Midnight's Children

Jun 09, 2023 10:18

I recently finished reading Midnight's Children. This is the book which catapulted Salman Rushdie to fame and remains one of the more popular Booker Prize winners of all time. To the best of my recollection I had not read anything by Rushdie previously, and I have generally enjoyed other pieces of art inspired by the partition of India and Pakistan, so this seemed like a fine place to start.

Based on a sample size of one book, Rushdie has a lot in common with Tom Robbins, including the 'seriocomedy' perspective, a bunch of magical realism and a focus on smells. Since I like Robbins, this wasn't a drawback.

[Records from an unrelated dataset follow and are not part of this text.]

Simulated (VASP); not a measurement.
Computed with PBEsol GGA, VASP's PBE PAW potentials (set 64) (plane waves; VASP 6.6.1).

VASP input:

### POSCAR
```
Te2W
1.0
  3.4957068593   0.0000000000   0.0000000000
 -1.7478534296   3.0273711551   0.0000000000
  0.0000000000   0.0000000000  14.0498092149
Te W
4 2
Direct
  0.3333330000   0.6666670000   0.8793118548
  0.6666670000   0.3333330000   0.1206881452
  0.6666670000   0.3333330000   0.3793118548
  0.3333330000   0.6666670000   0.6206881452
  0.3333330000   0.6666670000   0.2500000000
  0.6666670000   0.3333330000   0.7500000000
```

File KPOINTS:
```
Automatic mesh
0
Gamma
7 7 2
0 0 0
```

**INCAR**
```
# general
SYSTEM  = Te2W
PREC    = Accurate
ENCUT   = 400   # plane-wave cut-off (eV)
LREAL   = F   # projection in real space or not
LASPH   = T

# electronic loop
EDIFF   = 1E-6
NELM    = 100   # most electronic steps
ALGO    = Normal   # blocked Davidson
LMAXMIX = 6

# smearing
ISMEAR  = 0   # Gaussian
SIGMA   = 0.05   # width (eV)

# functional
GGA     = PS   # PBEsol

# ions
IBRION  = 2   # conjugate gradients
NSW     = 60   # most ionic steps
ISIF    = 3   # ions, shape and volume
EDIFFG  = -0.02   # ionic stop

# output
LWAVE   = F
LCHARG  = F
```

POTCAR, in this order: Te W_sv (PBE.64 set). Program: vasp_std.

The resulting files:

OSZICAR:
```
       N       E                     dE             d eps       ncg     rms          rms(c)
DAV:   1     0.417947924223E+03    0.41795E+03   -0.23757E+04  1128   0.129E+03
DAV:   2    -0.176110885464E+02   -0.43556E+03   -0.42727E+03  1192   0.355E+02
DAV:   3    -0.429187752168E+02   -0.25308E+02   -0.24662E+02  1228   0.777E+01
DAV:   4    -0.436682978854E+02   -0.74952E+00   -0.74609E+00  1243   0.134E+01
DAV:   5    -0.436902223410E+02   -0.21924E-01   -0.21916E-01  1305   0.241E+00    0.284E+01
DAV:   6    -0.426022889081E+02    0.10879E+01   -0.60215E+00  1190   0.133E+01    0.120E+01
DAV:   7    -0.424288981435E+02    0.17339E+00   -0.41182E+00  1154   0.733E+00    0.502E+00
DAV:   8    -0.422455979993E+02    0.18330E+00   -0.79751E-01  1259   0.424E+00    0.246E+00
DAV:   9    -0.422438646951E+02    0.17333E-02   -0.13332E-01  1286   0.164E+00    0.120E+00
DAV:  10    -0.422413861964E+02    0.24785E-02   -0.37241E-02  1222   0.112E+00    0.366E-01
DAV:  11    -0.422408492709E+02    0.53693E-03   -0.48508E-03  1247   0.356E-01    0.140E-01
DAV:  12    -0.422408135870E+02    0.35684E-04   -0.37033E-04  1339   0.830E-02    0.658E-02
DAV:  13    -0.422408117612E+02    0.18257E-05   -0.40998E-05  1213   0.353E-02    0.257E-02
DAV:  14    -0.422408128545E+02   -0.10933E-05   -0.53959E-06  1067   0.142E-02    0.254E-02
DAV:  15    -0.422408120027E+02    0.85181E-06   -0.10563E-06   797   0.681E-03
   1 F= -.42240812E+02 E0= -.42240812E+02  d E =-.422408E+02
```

As I am not an expert or even particularly knowledgeable on the history of Pakistan, India and Bangladesh outside of the partition, I'm sure I missed a lot of the references that were being made to historical events and how the main character's life relates to the country. This slowed me down sometimes (imagine reading a novel about the Civil War if you didn't know much more about it than who Abraham Lincoln was; you'd be confused), but the surface connections were still enough to keep me moving.

Having said that, the main reason I'm writing this is because the book had a quote about memory that really resonated with me, which I include here. This is from page 253, which is in the chapter "At the Pioneer Cafe" in the edition I borrowed from the library. As always, transcription errors are on me.
Memory's truth, because memory has its own special kind. It selects, eliminates, alters, exaggerates, minimizes, glorifies, and vilifies also; but in the end it creates its own reality, its heterogeneous being ever trusts someone else's version more than his own.

And less about memory, but still worth recording, from page 457 in the chapter "Sam and the Tiger".
Who what am I? My answer: I am the sum total of everything that went before me, of all I have been seen done, of everything done-to-me. I am everyone everything whose being-in-the-world affected was affected by mine. I am anything that happens after I've gone which would not have happened if I had not come. Nor am I particularly exceptional in this matter; each "I", every one of the now-six-hundred-million-plus of us, contains a similar multitude.